Nrounds vs max_depth

Hello all –
There’s seems to be a trade-off between the maximum depth of the trees (max_depth) and the number of iterations (nrounds). Specifically, as one goes up the other tends to go down. In my analysis (70,000 rows, about 1000 predictors), I am attempting to use a grid search to find the optimal value for these parameters (as well as a few others). However, the cross validation scores suggest that the optimal model is obtained when max_depth exceeds 100, with a modest nrounds values (~200).

It seems to be like the opposite (i.e. high nrounds and lower max_depth) makes more sense for the ability to generalize the results to other databases, but it feel weird to just go with this feeling arbitrarily. Am I missing something? Is there a better criteria (other than CV that is) for setting max_depth?

You should use nested cross-validation, since you are trying to estimate the generalization performance of the model as well as the hyperparameter search procedure. See

You might be overestimating the generalization capacity of the model. See the linked article.

Thanks Philip - so I completely understand that you shouldn’t evaluate the model performance using the same dataset that was also used for tuning the parameters. Still, my question here is not about the absolute performance, but rather about the choice of the hyper-parameters to use. The CV process should help guide the choice of parameters.

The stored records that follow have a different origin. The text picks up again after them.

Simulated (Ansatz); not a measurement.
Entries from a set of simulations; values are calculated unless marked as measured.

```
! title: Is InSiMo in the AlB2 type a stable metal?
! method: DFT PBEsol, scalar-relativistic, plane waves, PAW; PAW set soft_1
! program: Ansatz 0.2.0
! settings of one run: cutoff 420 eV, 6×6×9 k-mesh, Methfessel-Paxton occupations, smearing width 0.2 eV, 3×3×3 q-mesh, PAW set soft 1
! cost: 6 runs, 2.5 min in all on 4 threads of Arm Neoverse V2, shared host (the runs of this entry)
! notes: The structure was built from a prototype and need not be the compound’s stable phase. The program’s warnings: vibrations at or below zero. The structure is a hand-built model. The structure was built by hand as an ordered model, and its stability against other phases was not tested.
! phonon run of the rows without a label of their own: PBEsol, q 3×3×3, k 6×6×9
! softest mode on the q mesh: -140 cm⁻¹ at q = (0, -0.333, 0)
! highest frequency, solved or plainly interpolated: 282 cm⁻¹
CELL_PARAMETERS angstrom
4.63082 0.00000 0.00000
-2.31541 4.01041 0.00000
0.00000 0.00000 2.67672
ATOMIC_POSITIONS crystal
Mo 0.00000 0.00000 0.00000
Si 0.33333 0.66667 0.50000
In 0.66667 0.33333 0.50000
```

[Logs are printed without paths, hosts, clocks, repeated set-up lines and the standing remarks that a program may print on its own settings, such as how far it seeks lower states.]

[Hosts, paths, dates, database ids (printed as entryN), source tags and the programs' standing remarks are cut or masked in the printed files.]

There is a trade off between the number of iterations to tree depth - the shallower trees are, the more iterations are needed. In general, my understanding is that shallower trees are better for generalizability. Intuitively that also makes sense - i.e. you better off with a model that has nrounds of 1,000 and tree depth of 3 than a model that has nrounds of 150 and tree depth of 100. Yet, if CV scores suggest that deeper models are better, should one go with this? I had never seen any publications using xgboost that reported such deep trees, so the choice seems odd to me, but then making another decision arbitrarily also seems unfair.

In any case, since the databases we are handling are quite big, our go to approach is usually to initially split the data to a training and a test set, do the CV for tuning on the training data, then use the full training data for training the model, and finally report the performance on the never seen before test set. This, to my understanding, should give unbiased results similar to the nested CV. Am I missing something?

Thanks again

Keep in mind that setting max_depth=100 does not necessarily produce a tree with depth 100, due to presence of other regularizing hyperparameters, e.g. min_child_weight and gamma.